Palm oil prices fell on Tuesday
Palm oil prices fell, likely due to profit-taking following the Lunar New Year holidays. Crude palm oil prices are likely to be capped by a stronger ringgit, the postponement of the mandatory use of B50 biodiesel in Indonesia, and rising inventories in Malaysia, IOI Corp. Bhd, a major palm oil player, said after releasing its second-quarter financial results. However, the company noted that crude palm oil prices could remain above MYR4,000 per tonne for the next three months, and that the premium of soybean oil over palm oil could support demand.
On Tuesday, Malaysian palm oil futures fell for a third straight session, weighed down by a stronger ringgit and cargo inspection data indicating weak exports.
The benchmark FCPO1 palm oil contract for May delivery on Bursa Malaysia fell 29 ringgit, or 0.71%, to 4,054 ringgit (US$1,042.16) per metric tonne by midday.
“The market is looking for a new direction, and there’s little news to change it,” said Paramalingam Supramaniam, director of Selangor-based brokerage Pelindung Bestari, adding that a strong ringgit and weak export data are weighing on prices.

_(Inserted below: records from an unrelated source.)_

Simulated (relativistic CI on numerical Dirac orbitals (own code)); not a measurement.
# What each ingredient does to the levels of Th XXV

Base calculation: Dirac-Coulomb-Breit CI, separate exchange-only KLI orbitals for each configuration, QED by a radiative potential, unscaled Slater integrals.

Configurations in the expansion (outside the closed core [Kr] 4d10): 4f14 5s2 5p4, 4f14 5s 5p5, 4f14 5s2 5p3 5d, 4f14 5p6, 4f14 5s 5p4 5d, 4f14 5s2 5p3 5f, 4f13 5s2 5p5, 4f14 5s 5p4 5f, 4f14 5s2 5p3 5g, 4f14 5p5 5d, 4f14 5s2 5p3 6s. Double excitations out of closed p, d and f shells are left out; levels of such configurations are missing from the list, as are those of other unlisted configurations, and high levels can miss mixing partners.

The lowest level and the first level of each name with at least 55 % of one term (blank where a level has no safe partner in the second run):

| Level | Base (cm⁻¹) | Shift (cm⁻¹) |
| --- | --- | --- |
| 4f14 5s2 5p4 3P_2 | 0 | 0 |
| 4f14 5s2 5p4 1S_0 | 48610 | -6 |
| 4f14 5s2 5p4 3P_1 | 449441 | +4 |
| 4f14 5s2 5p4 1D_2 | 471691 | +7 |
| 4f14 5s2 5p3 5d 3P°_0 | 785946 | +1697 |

According to cargo testing firms Intertek Testing Services and AmSpec Agri Malaysia, Malaysian palm oil exports from February 1-20 are estimated to have declined by 8.9% to 12.6% month-on-month.
The ringgit weakened 0.05% against the dollar, but still held at its highest level since April 2018.
The Malaysian Palm Oil Council said on Tuesday that crude palm oil prices in March are expected to fluctuate between 4,000 and 4,300 ringgit (US$1,026-1,103) per metric ton, as tightening supplies, improving demand from India, the largest buyer, and resilient US soybean oil prices will support palm oil prices.
The most actively traded Dalian soybean oil contract rose 0.97%, while the palm oil contract rose 0.85%. Soybean oil prices on the Chicago Mercantile Exchange were unchanged.
Palm oil prices follow those of competing edible oils as it fights for share in the global vegetable oil market.
Palm oil prices may again reach their peak of RM4,156 per tonne on February 20, which could be supported by a surge in growth.